August 31st, 2024, a date that will live in infamy for many music fans. It should have been a regular old Saturday morning with a cup of tea and drowsy greetings, but instead it was the start of a 10-hour long slog that only resulted in disappointment for millions of people who were trying, on that fateful morning, to book Oasis tickets using the faulty Ticketmaster site.
I’m of course talking about the Oasis reunion tickets fiasco which left the internet ablaze for a week or so following the stories of unreliable connections to the website, queueing with 500,000 people just to have a chance to book a ticket, and the fact that people were getting kicked out of said queues because they were flagged as a bot. To summarise, it was hell for real fans; and I make the distinction of “real fans” since many of those who managed to get tickets either weren’t real fans of the band or they were buying them just so they could resell them elsewhere at over ten times the face value (despite the fact these tickets would ultimately be invalid). That being said, the face value wasn’t exactly a bargain: to see Oasis in 1996 at Knebworth, you’d have to fork out a whopping £22.50; to see the newly reformed Oasis, you’d have to pay £73. For some this was a reasonable price, and I suppose it was, until they started to inflate the prices up to £350 for a standard ticket.

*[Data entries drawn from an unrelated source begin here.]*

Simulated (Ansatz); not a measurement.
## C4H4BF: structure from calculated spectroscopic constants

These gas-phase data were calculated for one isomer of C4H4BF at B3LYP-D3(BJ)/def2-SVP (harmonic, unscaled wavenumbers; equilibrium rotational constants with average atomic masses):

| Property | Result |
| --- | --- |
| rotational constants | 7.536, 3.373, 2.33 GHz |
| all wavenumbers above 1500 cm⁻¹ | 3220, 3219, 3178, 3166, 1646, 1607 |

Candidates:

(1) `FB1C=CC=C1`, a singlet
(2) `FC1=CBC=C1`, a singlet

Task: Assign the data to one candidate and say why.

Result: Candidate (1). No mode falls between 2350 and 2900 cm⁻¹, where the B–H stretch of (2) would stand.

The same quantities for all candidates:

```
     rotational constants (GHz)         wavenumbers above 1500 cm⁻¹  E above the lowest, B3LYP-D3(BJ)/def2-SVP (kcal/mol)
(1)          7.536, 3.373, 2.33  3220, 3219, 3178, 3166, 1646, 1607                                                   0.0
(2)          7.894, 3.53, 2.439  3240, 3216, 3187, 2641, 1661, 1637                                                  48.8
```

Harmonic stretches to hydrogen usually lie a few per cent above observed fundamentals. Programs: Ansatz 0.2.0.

However, this wasn’t the end of the pricing issue, as people were only allowed to resell tickets and purchase them on one platform and one platform only, Twickets. This was to alleviate concerns of scalping, as tickets were being sold on Viagogo for up to £5000 despite the fact everyone knew they would be invalid. The main issue arose over the fact that despite promising that tickets would only be resold at face value, there was a £50 booking fee, and “face value” meant the inflated value of £350. The booking fee was subsequently dropped to around £25 but it still cost people almost £1000 for two tickets.
This is where Ticketmaster’s dynamic pricing system comes into play, this system allows Ticketmaster to inflate ticket prices based on demand to over four times the face value. Some say this means reserving live shows for the rich only. Ticketmaster justify it by saying it helps to combat ticket scalpers, those who purchase tickets to resell them for thousands, but this has led to it becoming very hard to see the artists you love and demonstrates the corporate greed of big ticketing companies. Sadly, this is by no means an isolated case of said greed, as Ticketmaster has shady practices and controversies running back decades.
A very notable, but early, example of the sheer greed of Ticketmaster is demonstrated in the 1994 case of “Pearl Jam VS Ticketmaster”, as it has come to be known. To give a rundown of what happened, Pearl Jam felt as if Ticketmaster were not only monopolising the ticket distribution service, but also were unfairly raising the price of tickets through service fees (Pearl Jam requested $1.80 service fees, but Ticketmaster ended up selling some tickets with service fees as high as $18).
If that wasn’t enough to convince you of the complete moral deprivation of this company, let’s use Taylor Swift’s Eras tour as a contemporary example. Taylor Swift encountered many of the same issues that Oasis would later experience: the website crashed continuously, the queues were ridiculous, and tickets were being bought by bots and resold for up to $22,000, an astronomical sum of money. This happened after people at Ticketmaster assured Taylor that the website could handle the demand her fans would put on it.
I find it shocking that Ticketmaster have refused reform on several occasions, refused to be transparent with artists, and most of all, blocked fans from seeing their favourite artists. This has greater implications than just personal dissatisfaction, this indicates to me that a complete decline in cultural enrichment is on the horizon, but not for all, no, only for those who are less well off in our society, those who deserve these experiences the most. Music should not be a luxury for the rich. Music is a universal form of human expression which should not be exploited by the upper echelons of the business world for monetary gain to this extent.